Source AP ©

Germany's Chancellor hopeful of toughening terror laws

Germany's Chancellor Angela Merkel said she is optimistic that Germany will draw up new anti-terror measures, arguing for a combination of "freedom and security" as a new poll suggested her party may be benefiting from last week's foiling of an alleged bomb plot.

German officials are moving toward making training at a terror camp a crime following last week's arrest of three alleged Islamic radicals, believed to have undergone training in Pakistan, for planning to bomb U.S. and other facilities in Germany.

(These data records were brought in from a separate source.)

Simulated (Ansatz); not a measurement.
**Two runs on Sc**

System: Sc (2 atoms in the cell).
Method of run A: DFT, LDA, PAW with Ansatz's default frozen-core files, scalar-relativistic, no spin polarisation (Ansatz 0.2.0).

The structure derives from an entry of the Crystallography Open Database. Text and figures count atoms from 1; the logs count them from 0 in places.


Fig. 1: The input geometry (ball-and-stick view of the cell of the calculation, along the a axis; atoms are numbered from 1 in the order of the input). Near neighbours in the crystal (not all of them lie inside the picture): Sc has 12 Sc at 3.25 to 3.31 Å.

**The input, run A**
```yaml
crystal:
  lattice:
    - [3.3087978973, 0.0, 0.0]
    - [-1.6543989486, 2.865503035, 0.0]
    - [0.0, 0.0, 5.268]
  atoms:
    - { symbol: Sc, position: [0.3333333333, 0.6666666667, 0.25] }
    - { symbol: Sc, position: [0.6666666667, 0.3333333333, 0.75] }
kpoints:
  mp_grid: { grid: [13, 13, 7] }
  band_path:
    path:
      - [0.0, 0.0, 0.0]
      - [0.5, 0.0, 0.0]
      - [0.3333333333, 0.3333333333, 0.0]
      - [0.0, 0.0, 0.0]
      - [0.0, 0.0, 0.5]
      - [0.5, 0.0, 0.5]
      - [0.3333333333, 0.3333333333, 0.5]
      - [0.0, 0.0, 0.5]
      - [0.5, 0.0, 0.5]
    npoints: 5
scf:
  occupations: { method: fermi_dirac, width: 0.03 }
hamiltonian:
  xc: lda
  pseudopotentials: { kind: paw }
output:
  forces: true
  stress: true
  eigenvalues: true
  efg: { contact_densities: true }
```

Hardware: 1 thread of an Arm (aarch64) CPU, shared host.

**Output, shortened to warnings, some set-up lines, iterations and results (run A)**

However, the conservative Merkel's left-right coalition remains divided over her party's calls for quick approval of proposals giving police greater powers to snoop on Internet users - including letting police send "Trojan horse" software in fake e-mails. That would permit searches of terror suspects' hard drives without their knowledge.

"We know that, perhaps this week, there was supposed to be a terrible attack in Germany," Merkel said during a speech to parliament.

"I am optimistic that we will succeed in putting into a bill what the Federal Crime Office needs to fight terrorism - and I won't hide the fact that, for me, online searches belong to that as well," she told lawmakers.

Members of the center-left Social Democrats - who form half of Merkel's governing coalition - have argued that permitting increased online searches could be an invasion of personal privacy, and oppose rushing through legislation.

The searches have been championed by Interior Minister Wolfgang Schaeuble, a member of Merkel's Christian Democratic Union.

"I recommend holding this discussion in a climate in which we do not open false fronts, but instead all decide together for freedom and security in equal measure," Merkel said.

"But I think we should bear in mind that there must be no spheres in this society where the security authorities have no possibility to intervene - naturally, always in a constitutional way."

The Social Democrats' leader in parliament, Peter Struck, said the legal framework must first be clear - but "if it is necessary to fight terrorist activities, we are not against online searches."

Merkel's party has long benefited in polls from the chancellor's assured performance on the international stage, while the Social Democrats - who led Germany's previous government - have lagged as they struggle to energize core left-wing supporters.